The New Jersey Legislature’s committee dedicated to investigating last September’s lane closures on the George Washington Bridge issued new subpoenas Tuesday asking for testimony from four people including Gov. Chris Christie’s top spokesman, Michael Drewniak. In a statement announcing the subpoenas, the committee’s co-chairs, State Senator Loretta Weinberg and Assemblyman John Wisniewski, said the subpoenas meant their investigation is moving into a “key stage.”
“With these subpoenas for testimony, the joint committee is moving to a key stage of its investigation into how this abuse of government power and threat to public safety occurred,” Wisniewski and Weinberg said. “The people of New Jersey continue to deserve clear answers as to how this abuse was allowed to happen, and the four people we’ve called to testify can begin providing insight into the troubling environment that allowed something as concerning as these lane closings to happen.”
The lane closures led to days of gridlock in Fort Lee, N.J. Some Democrats have alleged they were ordered to retaliate against Fort Lee Mayor Mark Sokolich for declining to endorse Christie’s re-election bid.
In addition to Drewniak, the committee subpoenaed testimony from Christie’s former director of governmental affairs, Christina Renna. The committee also subpoenaed two officials at the Port Authority of New York & New Jersey, which oversees the bridge.
Renna is scheduled to testify before the committee along with Port Authority Commissioner William “Pat” Schuber on May 6. Drewniak and Port Authority Executive Director Pat Foye are scheduled to testify May 13. Drewniak did not immediately respond to a request for comment from Business Insider Tuesday.

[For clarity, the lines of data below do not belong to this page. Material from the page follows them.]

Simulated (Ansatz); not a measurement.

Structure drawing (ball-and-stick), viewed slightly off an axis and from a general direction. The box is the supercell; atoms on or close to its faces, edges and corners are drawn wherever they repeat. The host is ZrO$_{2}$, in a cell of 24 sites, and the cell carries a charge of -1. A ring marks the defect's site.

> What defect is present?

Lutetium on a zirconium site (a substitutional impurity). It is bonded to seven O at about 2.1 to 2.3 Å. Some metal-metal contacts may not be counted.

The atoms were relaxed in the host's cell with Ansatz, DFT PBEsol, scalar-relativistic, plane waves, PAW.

Documents subpoenaed by the Legislature’s transportation committee late last year showed close aides to Christie were involved in discussions about the lane closures before they occurred. Last month, lawyers hired by the governor’s office released an internal review of the closures that concluded Christie “did not know of the lane realignment beforehand and had no involvement in the decision to realign the lanes.” The review found two people, former Port Authority official David Wildstein and Christie’s ex-deputy chief of staff, Bridget Ann Kelly both “knowingly participated” in the plan to shut the lanes “at least in some part, for some ulterior motive to target Mayor Sokolich.”
Renna, who resigned in February, reported to Kelly. Earlier this month, a judge ruled Kelly did not have to comply with the committee’s subpoena. On Monday, a source in the New Jersey State House told Business Insider the committee would subpoena people whose testimony could shed light on the actions of others, including Kelly and Stepien.
In an interview with Business Insider Monday, Weinberg said reforming the Port Authority would be a main focus of the committee going forward. Weinberg and Wisniewski said they believed the testimony from these four people would be “crucial” to those reform efforts in their statement about the subpoenas.
“Their insight will be crucial to our reform efforts,” they said. “We look forward to their cooperation and testimony.”